KUALA LUMPUR: Though Malaysia’s industrial production growth in October slowed and came in below expectations, analysts expect year-end sales and rising commodity prices to help sustain the pace of growth at a healthy level.

Yesterday, the Statistics Department reported that Malaysia’s October industrial production index (IPI) grew 3.4% year-on-year (y-o-y) — a 13-month low — driven by expansion in the country’s manufacturing, mining and electricity output.

Manufacturing output rose 4.2% and mining grew 0.8%, as electricity production climbed 4.6%.

However, October’s IPI growth missed market expectations of 4.1% y-o-y, said MIDF research in a note yesterday. During the same month last year, the y-o-y IPI growth came in at 4.2%.

The research house said the manufacturing segment’s output growth of 4.2% was also the lowest so far in 2017, citing weaker demand from top trade destinations, namely China and European Union, as a major factor for the slowdown in Malaysia’s industrial production.

“Malaysia’s exports to China grew at an 11-month low in October. The export growth was in line with [a] slowdown in China’s IPI and retail sales performances during the month. Hence, manufacturing production, such as electrical and engineering, petroleum-related products, and transport machinery and other manufactures recorded lower growth as compared with September’s,” said MIDF. IPI growth in September 2017 remained unchanged at 4.7% y-o-y.

Nonetheless, MIDF noted that manufacturing production, together with the overall IPI performance, are expected to return to a solid pace in November given the double-digit growth in China’s external trade, as exports climbed 12.3% y-o-y and imports gained 17.7% y-o-y.
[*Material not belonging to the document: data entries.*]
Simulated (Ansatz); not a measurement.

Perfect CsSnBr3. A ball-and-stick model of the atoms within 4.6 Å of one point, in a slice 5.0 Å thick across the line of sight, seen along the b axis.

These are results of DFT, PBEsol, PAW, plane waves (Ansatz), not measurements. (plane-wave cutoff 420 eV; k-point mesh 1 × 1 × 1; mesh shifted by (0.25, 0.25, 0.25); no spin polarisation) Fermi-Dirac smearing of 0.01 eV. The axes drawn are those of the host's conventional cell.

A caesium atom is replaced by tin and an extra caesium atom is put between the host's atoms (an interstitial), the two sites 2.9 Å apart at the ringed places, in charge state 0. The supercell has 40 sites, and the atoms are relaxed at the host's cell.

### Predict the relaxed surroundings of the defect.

It added that the continuous uptrend in both wages and employment in the manufacturing sector also provides a bright outlook for the country’s economic activities in the last quarter of the year.

“[The] encouraging trend of IPI growth is expected to continue for the rest of 4Q [of] 2017, given that robust external trade performance continues and modest increase[s] in commodity price[s] will boost industrial activity in Malaysia. Due to strong export performances for the past 10 months of 2017 and optimistic business confidence, we believe the upbeat momentum will remain and thus cause positive spillover effects on Malaysia’s industrial production this year.

“Based on [the] solid uptrend in trade activities and steady domestic consumption, we expect industrial production growth to hit 4.8% in 2017,” said MIDF Research. 2016’s average IPI growth was at 3.8%.